'No procession, no breakfast'

The legal profession is in two minds about the traditional opening of the legal year. With senior members of the judiciary under heavy public scrutiny following the Supreme Court judgment on prorogation, what is wiser – a ceremonial show of strength, all elaborate wigs and gowns, and the usual Westminster Abbey procession, service and breakfast for 700 people? Or try something more low-key?

Perhaps senior judiciary could even dress down a bit, and lose the wigs. Maybe they could still go to the abbey, but have breakfast before they leave home so they can just get back to work after a quick prayer for appropriate divine guidance in their judgments.

If Obiter sounds dangerously radical for mooting this, it is worth noting that there is a precedent. We are indebted here to district judge Lorna Grosse, who sits in the Court of Protection and Bromley Family Court. Clearing out her late parents’ garage, she came across a copy of Picture Post from 21 October 1939, a few weeks after the outbreak of war.

Along with a comment piece by prime minister Neville Chamberlain and various lifestyle features, the ‘Life for London’ photo pages pictures ‘Judges With Gas Masks’ (pictured). ‘The usual service at the beginning of the new Law Term is held at Westminster Abbey,’ the Post informed readers. ‘But there are no wigs, no robes, no procession, no breakfast. And the judges carry their gas masks.’

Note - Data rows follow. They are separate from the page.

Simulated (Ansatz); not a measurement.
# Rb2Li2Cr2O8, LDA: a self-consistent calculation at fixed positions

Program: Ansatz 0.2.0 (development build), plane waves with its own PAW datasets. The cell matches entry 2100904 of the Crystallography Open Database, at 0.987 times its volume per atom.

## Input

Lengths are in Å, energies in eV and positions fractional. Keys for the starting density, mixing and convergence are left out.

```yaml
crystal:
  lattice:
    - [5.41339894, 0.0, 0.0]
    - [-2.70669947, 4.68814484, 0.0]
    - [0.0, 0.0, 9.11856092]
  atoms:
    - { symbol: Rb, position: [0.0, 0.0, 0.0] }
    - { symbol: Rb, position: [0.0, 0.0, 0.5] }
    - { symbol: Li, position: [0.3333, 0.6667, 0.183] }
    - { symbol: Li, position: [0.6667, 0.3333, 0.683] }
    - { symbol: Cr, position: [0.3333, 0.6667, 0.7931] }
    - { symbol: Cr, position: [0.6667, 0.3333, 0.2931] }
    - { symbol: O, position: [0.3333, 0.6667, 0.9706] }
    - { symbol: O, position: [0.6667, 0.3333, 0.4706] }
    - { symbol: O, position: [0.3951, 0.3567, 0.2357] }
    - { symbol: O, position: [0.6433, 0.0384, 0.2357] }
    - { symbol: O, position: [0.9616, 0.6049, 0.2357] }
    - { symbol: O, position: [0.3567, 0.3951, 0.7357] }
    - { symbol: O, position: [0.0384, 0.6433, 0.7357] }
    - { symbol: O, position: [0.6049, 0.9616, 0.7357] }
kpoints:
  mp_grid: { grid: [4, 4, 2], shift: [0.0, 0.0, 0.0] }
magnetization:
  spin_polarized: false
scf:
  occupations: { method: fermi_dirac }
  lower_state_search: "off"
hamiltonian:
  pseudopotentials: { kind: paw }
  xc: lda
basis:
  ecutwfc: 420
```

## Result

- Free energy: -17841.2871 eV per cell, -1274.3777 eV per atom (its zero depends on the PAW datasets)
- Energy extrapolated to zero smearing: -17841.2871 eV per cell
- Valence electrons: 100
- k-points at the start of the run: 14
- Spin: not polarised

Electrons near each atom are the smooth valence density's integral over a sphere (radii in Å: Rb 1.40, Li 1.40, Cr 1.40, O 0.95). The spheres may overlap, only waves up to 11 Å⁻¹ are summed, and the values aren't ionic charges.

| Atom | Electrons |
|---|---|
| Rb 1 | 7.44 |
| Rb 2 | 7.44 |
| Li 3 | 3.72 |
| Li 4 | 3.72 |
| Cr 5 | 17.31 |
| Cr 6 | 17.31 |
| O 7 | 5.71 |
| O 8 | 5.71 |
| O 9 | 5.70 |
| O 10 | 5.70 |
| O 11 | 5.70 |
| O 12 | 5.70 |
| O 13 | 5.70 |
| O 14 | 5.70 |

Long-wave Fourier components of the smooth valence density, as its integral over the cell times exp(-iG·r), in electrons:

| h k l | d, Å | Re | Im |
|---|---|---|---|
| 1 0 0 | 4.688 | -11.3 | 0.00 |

October 1939 was in fact the last such service of the war. In 1940 bomb damage to the abbey meant the service was cancelled. It was not held again till 1946. Since then there has been one other disruption to the form that will be on show tomorrow. In 1953 the Queen bagged the abbey for her coronation on 2 June, and the judges had to use nearby St Margaret’s church as the coronation structures and decorations had still not been removed.